Thursday, April 14, 2011

2ème Festival Algerien de la Musique Andalouse 1969 Volume 1:4



2ème Festival Algerien de la Musique Andalouse 1969 Volume 1 [4 of 6]

Musique Classique Arabe -
Maroc-Libye-Le Caire-Tunisie-Turquie
Alger • Constantine • Tlemcen

Label: Mehradjane RTA Production
Production de la Radiodiffusion Television Algerienne



Disque 4




Side A  [Matrix No - RTA 4 LPL 4815 380]


El Haoua el Djamil 
(Tlemcen) Direction Ahmed Mellouk

Nouba Rasd Eddil

Touchia
M'Cedder - Châârek min djanah eddhalam
Ensraf - Kad Dharrani el Haoua
Khlass - Lakaytouha fi ettawafi tassaâ



Side B  [Matrix No - RTA 4 LPL 4816 380]

Ensemble de Blida 
Direction El Hadj Medjber 
- chanteurs Mohamed Benguergoura, Dahmane Ben Achour


Mohamed Benguergoura

Betaïhi Ghrib - Amla Kououss el Khilaâ


Dahmane Ben Achour


Istikhbar Zidane 
Derdj raml - Lach Toufakir
Ensraf - Bi abi man zara Laylan






We have at last reached the fourth LP and to me this record is the best in the box and mostly really because of the B-side! The ensemble El Haoua el Djamil led by Ahmed Mellouk on the A side with the Nouba Rasd Eddil a beautiful piece of music and is evidently very good. It is a beautiful rendition that stands on its on merits but for me the flip side gets much more playtime.

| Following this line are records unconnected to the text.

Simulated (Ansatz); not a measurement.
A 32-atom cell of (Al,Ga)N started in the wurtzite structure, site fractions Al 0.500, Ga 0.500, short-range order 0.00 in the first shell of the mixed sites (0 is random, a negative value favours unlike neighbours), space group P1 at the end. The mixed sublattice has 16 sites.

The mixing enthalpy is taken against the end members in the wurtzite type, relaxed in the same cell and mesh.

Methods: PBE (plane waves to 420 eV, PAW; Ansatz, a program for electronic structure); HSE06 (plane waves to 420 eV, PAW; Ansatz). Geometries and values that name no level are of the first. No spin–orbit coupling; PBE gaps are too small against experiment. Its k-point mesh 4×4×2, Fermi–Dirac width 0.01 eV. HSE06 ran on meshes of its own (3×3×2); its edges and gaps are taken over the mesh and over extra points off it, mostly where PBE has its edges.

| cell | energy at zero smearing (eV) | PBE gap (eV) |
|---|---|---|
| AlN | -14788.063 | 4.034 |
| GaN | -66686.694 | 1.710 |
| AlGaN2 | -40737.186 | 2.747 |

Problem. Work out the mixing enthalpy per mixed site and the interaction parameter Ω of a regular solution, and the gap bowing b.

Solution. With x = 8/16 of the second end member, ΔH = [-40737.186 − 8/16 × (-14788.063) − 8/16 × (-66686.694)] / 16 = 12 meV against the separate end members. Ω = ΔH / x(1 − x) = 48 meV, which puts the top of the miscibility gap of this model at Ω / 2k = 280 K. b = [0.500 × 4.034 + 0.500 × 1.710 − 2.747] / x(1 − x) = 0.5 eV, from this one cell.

This fourth disc from the box, is the one where Mohamed Benguergoura and Dahmane Ben Achour accompanied by the Ensemble de Blida under the direction of El Hadj Medjber appears in all subtle splendor! Mohammed Benguergoura is one of the old masters, father of the maybe ironically better remembered son Mustapha Benguergoura also a very good musician but not of the same stature. I would like more information about him and if anyone knows of any other recordings with him please let me know. It is a short but beautiful piece and in one short passage you can also here them singing the refrain in unison! I could listen for hours to his wonderful voice. But it gets even better, the next track on the B-side, and also the longer one, has Dahmane Ben Achour singing in full splendour! His torn yet smooth voice soothing and hovering with a withheld glow but with a constant passion that can draw flames from totally consumed cinders, it always moves me deeply and kindles my flame for hopeless passion. "The only true and pure love is the unrequited love. the only true believer is he that is of continued faith without any hard proof". The Sufi sentiments of loosing oneself submersed in love, runs deep in these musical passages.




Ahmed Mellouk

Sheikh Ahmed Mellouk was born the 3rd of August in 1931, in the densely populated neighborhood of El Qorrane in the old medina of Tlemcen. At nine years he was already an orphan, and from a young age, he learned to play the "fhel" (a kind of flute) and the"guimbri "(a stringed instrument made of a turtle shell) which he played brilliantly. At 12, he sang beautifully and mastered all sorts of other musical instruments. In 1959 he founded the association "El Hawa el Jamil", so named with a reference to a Qacida composed to him by Dr. Mohamed El Cherrak Ghosli that he adopted as prelude music but probably also from the name of the neighbourhood were the old radio station in Tlemcen that he frequented regularly for "live recordings"were located.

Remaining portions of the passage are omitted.